Through preceptoriship your employer can help you transform from student nurse to staff nurse …
“I keep being told that I should ask about the preceptorship scheme,” says Camilla Smith, third year student nurse. “But to be honest, I don’t even know what makes a good preceptorship and what makes a bad one.”
If a role is available for a newly qualified nurse then the NMC states that there should be a procedure in place to help ease them safely into the role of a nurse. This tends to be known as a “preceptorship”.
Every workplace is different in how they go about preceptorship but newly qualified nurses tend to be referred to as being “on preceptorship” during their first six months to a year.

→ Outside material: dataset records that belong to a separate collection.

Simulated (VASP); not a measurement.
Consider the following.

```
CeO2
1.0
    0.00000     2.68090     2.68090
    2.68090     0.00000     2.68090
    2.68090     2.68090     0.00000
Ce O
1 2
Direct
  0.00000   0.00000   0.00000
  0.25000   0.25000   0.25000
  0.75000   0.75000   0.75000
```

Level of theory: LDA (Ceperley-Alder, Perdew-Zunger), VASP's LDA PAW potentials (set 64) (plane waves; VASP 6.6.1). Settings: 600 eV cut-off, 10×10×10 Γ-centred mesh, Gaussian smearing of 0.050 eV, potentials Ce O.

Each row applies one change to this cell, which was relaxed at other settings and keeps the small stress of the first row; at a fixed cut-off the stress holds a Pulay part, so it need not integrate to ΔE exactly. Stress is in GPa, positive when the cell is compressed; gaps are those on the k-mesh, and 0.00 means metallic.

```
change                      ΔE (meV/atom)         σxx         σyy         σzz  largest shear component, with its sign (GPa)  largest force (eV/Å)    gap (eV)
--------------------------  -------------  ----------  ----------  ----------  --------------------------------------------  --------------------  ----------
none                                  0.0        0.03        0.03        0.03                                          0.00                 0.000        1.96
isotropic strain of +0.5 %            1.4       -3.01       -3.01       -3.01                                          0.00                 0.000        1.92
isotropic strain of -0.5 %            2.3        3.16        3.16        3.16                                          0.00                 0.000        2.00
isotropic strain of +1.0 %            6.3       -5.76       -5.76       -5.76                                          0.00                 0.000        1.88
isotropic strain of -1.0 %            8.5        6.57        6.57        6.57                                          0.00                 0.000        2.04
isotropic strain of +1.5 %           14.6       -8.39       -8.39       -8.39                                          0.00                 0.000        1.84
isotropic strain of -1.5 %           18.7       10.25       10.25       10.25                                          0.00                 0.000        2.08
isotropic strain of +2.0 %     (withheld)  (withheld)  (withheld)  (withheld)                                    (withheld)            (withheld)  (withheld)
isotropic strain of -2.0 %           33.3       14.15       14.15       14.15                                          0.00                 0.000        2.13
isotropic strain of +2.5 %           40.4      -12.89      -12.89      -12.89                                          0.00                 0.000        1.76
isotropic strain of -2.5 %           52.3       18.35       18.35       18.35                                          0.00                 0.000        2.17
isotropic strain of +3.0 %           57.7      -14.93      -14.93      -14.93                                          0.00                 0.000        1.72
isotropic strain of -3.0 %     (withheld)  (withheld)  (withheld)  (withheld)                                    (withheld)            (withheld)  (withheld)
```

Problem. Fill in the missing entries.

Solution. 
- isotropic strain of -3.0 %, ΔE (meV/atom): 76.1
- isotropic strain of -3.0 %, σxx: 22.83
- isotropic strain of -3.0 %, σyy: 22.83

This involves you being assigned a “preceptor” to help show you the ropes and offer support. Many workplaces also give a new nurse a period of time working supernumerary while they find their feet.
You may be given a pack containing information about the ward and letting you know what you need to do in order to pass your preceptorship. This is to give you the chance to carry out tasks under supervision that you might not have been able to do as a student.
Once your preceptor and manager feel you have achieved everything you need to to pass your preceptorship you will be able to move up your first pay increment.
In your interview, you could ask:
- Do newly qualified nurses on your ward work supernumerary initially? If yes, for how long?
- If I were to be offered the job, would I be assigned a preceptor?
- Do you provide a preceptorship pack?
Although it may seem like extra work, your preceptorship can really help build your confidence.
It encourages you to reflect on how you are doing, both by yourself and with your preceptor and acts as building block between the role you had as a student and the role you have now as a nurse.